Google along with nine other companies were granted this week special administrative status for “white space” broadcast spectrum by the FCC. The spectrum was previously used as a buffer from television broadcast signals, but since TV has moved into the digital realm it is ripe for technological development.
One of the purposes would be to create a “super wi-fi” service with the spectrum because it has a long wavelength and thus could cover much more area than today’s standard wifi signals. It could perhaps create a national wifi service that could potentially be used to connect all sorts of devices.
That sounds promising. Surely Google wants to be able to connect many devices to the web as possible no matter where they are. That would surely boost cloud computing’s credibility. But what will the wireless carriers and broadband operators think of this? Google clearly has a close relationship with companies such as Verizon, is this an attempt to possibly compete with them down the line?
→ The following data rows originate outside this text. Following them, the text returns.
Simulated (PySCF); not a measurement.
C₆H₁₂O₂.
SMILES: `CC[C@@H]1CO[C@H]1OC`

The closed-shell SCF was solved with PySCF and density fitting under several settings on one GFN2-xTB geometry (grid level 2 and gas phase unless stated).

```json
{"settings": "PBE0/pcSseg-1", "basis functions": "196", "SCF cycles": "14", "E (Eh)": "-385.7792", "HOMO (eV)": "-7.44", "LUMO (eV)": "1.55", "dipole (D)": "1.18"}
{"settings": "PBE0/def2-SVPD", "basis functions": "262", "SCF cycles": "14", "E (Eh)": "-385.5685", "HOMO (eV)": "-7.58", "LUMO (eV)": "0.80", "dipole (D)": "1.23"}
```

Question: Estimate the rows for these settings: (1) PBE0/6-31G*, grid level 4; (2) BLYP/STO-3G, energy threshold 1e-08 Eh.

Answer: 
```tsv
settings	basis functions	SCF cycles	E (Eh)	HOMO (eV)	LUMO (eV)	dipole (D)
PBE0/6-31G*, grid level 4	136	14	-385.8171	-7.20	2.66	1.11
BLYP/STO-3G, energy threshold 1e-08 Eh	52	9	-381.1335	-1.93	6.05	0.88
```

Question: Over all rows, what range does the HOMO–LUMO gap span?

Let’s not forget that Google will be providing fast fiber broadband to some communities as a test in the near future. They feel as though operators don’t have enough incentive to invest in making the web faster. I don’t think that the problem is that operators don’t want to, they simply cannot justify spending billions on infrastructure when it’s not clear how they are going to profit from doing so. It’s unlikely they could simply start charging customers more.
But Google, on the other hand, has a monetization plan that shows the more people use the web, the more the company makes money. Thus their interest in “super wifi”.